Rivlin salutes student deeds

One of projects of the foundation encourages social leadership in high school students throughout the country, spurring them to reach their full potential.

January 12, 2017 00:08
4 minute read.
PRESIDENT REUVEN RIVLIN and his wife, Nechama, host Rona Ramon and students recognized for social le

PRESIDENT REUVEN RIVLIN and his wife, Nechama, host Rona Ramon and students recognized for social leadership in a ceremony at the President’s Residence. (photo credit: AMOS BEN-GERSHOM/GPO)

With four children to raise, Rona Ramon could not afford the luxury of self-pity when her husband, Ilan, a fighter pilot who was Israel’s first astronaut, died on February 1, 2003, when the Columbia space shuttle was destroyed in the atmosphere as it was returning home.

The tragedy was compounded in September 2009 when her son Assaf, who had followed his father into the air force and had exhibited similar leadership qualities, died at age 21 when his F-16 crashed in a training exercise.

In memory of her husband and son, and to continue their work and ambitions, Rona established the Ilan and Assaf Ramon Foundation, aiming to ignite in youths three essential values that exemplified Ilan and Assaf Ramon: academic excellence, social leadership and extraordinary courage.

One of projects of the foundation encourages social leadership in high school students throughout the country, spurring them to reach their full potential.

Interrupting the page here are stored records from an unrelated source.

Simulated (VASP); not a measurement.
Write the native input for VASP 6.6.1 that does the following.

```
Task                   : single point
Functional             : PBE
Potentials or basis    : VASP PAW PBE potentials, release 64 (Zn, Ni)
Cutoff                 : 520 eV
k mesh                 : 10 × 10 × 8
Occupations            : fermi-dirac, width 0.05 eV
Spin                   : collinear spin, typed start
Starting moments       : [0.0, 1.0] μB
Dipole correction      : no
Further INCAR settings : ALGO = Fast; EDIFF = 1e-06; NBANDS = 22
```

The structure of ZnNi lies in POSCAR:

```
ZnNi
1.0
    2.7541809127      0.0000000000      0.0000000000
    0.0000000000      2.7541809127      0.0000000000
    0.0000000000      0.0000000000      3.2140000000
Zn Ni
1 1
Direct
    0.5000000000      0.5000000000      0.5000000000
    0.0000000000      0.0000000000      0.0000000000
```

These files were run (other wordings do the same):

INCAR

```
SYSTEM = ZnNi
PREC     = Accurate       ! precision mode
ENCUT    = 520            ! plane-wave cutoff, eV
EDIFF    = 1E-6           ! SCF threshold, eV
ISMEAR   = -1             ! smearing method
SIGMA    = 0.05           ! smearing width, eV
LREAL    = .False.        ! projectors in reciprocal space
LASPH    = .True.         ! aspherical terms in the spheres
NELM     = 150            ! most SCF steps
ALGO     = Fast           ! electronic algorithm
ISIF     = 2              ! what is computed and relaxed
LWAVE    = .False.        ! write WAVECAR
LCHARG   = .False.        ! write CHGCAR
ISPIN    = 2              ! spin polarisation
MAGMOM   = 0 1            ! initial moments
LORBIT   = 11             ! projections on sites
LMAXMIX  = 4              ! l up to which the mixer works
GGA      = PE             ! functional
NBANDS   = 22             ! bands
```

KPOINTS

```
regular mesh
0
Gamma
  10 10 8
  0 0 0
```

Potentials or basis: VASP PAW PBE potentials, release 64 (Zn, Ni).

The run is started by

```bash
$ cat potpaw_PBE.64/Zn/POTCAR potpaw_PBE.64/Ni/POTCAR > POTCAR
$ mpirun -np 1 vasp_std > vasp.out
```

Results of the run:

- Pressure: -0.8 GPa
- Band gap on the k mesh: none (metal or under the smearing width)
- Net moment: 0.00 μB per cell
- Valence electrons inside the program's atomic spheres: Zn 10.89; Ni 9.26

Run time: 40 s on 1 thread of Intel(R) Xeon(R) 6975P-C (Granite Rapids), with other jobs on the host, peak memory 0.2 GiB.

Ramon brought a large group of such students to the President’s Residence on Wednesday to meet with President Reuven Rivlin and his wife, Nechama, in conjunction with Rivlin’s Israeli Hope initiative.

The students, who came from all over the country, had earlier received excellence awards for the examples they set in social leadership. Some were additionally involved in robotics, and one had created an app for student use in recording time spent on research and study.

The most common area of social bridge-building was between the students and Holocaust survivors, usually involving teaching the survivors how to use computers and mobile phones. The survivors sometimes used the informal lessons as a vehicle to open up and share painful memories.

Students working with survivors said that they learned a lot and felt that hearing these personal histories on a one-on-one basis gave them a much deeper understanding of what happened.

Ramon said that some 600 youngsters have engaged in the foundation’s two-year programs to date.

Alon, 17, of Ashdod said that he was inspired by the personalities of Ilan and Assaf Ramon – their ability to take initiative, advance to the next step and overcome adversities along the way.

He responded to a remark by Rivlin about the group being the leaders of the future, saying, “We are not just the generation of the future. We are the generation of the present.” High on the list of projects in which he is engaged is dialogue among people of diverse opinions. He made the point that he doesn’t allow them to scream at each other, but instead encourages them to respect each other’s differences.

Rivlin acknowledged that dialogue without screaming is definitely more effective, “because you can’t hear what the other side is saying when everyone is screaming.”

One of the more unusual projects with Holocaust survivors was disclosed by Chen, a dance student at the Jerusalem Music Academy.

Students and Holocaust survivors with a musical background work together on music composed during the Holocaust and create an arrangement for it, which they perform to large audiences.

Several such compositions have been performed at concerts at Yad Vashem and elsewhere, she said.

In addition to Holocaust survivors, students felt it important to help the more unfortunate – especially children with special needs – as mentors, coaches and teachers.

Some of the youths in Ramon’s group were involved in changing perceptions of the peripheral areas where they live. Nir and Itai from Dimona are highly technical and work with robotics, a field that they are actively promoting in their city.

Yuval from Ashkelon, in addition to working with Holocaust survivors to whom he teaches the intricacies of computer use, established a project for the prevention of shaming. He talks in classrooms about the long-term harm of shaming, telling students to think twice before they engage in character assassination that is impossible to retract. He organized an emergency phone service for distressed victims of shaming who seek help.

Naya, a shy girl from the North who is keen to address stereotype bias, brings Arab and Jewish students together and asks them what they know about each other’s culture. It’s usually very little – if anything at all – at first meeting.

“Look, you’re living right next to each other and you don’t know anything about each other,” she tells them.

Rivlin was pleased to learn about her project, saying that the local Arab community is an important bridge for making peace with neighboring countries.

Rivlin emphasized the significance of the Ramon Foundation.

“This is a family that represents both the pride and pain of Israel, has given Israel its best and has set an example of how to overcome the worst of tragedies.”

There are groups in Israel that have no resources, “and they need you,” Rivlin told his guests.